How to Make: Continuous Bias Binding

Written by: 
Oda May

Welcome to a new series here on the Moda Bake Shop! Instruction Sheets are printable pages that you will want to keep handy in your sewing room. Each one has simple and clear instructions for some basic sewing techniques. Today we are sharing how to make something every sewist will need at some point - continuous bias binding.

Quilt binding is typically cut on the straight grain of the fabric. In contrast, bias binding is cut on the bias, which gives the fabric more stretch. This stretch makes bias binding ideal for binding curves or for use on other items that need to move -  like clothing.

One fat quarter of fabric makes approximately 5 yards of bias binding. The length of the binding varies depending on how wide your strips are cut.

  • 1 Fat Quarter
  • Starch
  • Rotary cutter
  • Pencil or other  non-heat sensitive marking pen
  • Ruler or straight edge
  • Scissors

Lightly starch and press fat quarter to remove any wrinkles. Cut off the selvedge and trim fat quarter to 18"x 22".

Fold the top right corner of the fat quarter down to match the bottom edge, creating a 45 degree fold. Press along the fold. Unfold the fat quarter and use a rotary cutter to cut along the pressed line.

Move the cut triangle to the other end of the fat quarter, right sides together, as shown. Sew along the overlapping edge using a shortened stitch.

Press the seam open. The resulting shape is a parallelogram. Use a ruler and a pencil to mark binding widths across the fabric.
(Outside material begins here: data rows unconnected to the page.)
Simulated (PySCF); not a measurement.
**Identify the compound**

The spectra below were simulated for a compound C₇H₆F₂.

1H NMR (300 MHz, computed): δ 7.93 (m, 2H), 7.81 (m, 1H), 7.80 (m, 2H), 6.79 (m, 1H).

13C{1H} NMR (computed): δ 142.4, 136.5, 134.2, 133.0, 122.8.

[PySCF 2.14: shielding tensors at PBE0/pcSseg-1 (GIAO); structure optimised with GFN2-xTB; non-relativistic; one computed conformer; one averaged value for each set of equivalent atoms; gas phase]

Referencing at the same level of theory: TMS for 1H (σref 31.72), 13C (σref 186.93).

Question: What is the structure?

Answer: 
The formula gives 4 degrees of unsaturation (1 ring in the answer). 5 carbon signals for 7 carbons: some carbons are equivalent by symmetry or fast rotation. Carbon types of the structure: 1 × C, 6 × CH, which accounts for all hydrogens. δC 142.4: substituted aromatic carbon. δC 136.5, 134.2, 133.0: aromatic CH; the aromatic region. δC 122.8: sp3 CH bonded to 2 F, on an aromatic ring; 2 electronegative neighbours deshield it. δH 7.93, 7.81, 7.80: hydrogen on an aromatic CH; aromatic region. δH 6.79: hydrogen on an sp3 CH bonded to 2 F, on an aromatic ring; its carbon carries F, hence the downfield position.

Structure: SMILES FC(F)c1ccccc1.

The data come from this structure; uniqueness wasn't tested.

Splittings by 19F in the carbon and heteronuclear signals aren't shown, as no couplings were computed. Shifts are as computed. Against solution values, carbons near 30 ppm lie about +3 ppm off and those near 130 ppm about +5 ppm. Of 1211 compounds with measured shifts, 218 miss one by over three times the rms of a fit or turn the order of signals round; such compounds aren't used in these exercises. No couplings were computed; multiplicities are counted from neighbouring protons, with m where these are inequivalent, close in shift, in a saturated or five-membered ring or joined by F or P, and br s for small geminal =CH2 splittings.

Create a tube out of the fabric by matching and pinning the marked lines at the top and bottom. Offset the first line so it matches the second one at the top. Continue pinning at each pencil mark until you reach the end. The tube you are creating will appear crooked but as you get the full seam pinned and sewn, it will straighten out.

Sew a 1/4" seam along the pinned edge. Remove the pins and press the seam open.

Use your scissors to cut along the pencil line. The binding will unravel into a long strip as you go. Take extra care that you keep the layers separate and don't cut through both layers at once.

One fat quarter can make up to 5 yards of continuous bias binding.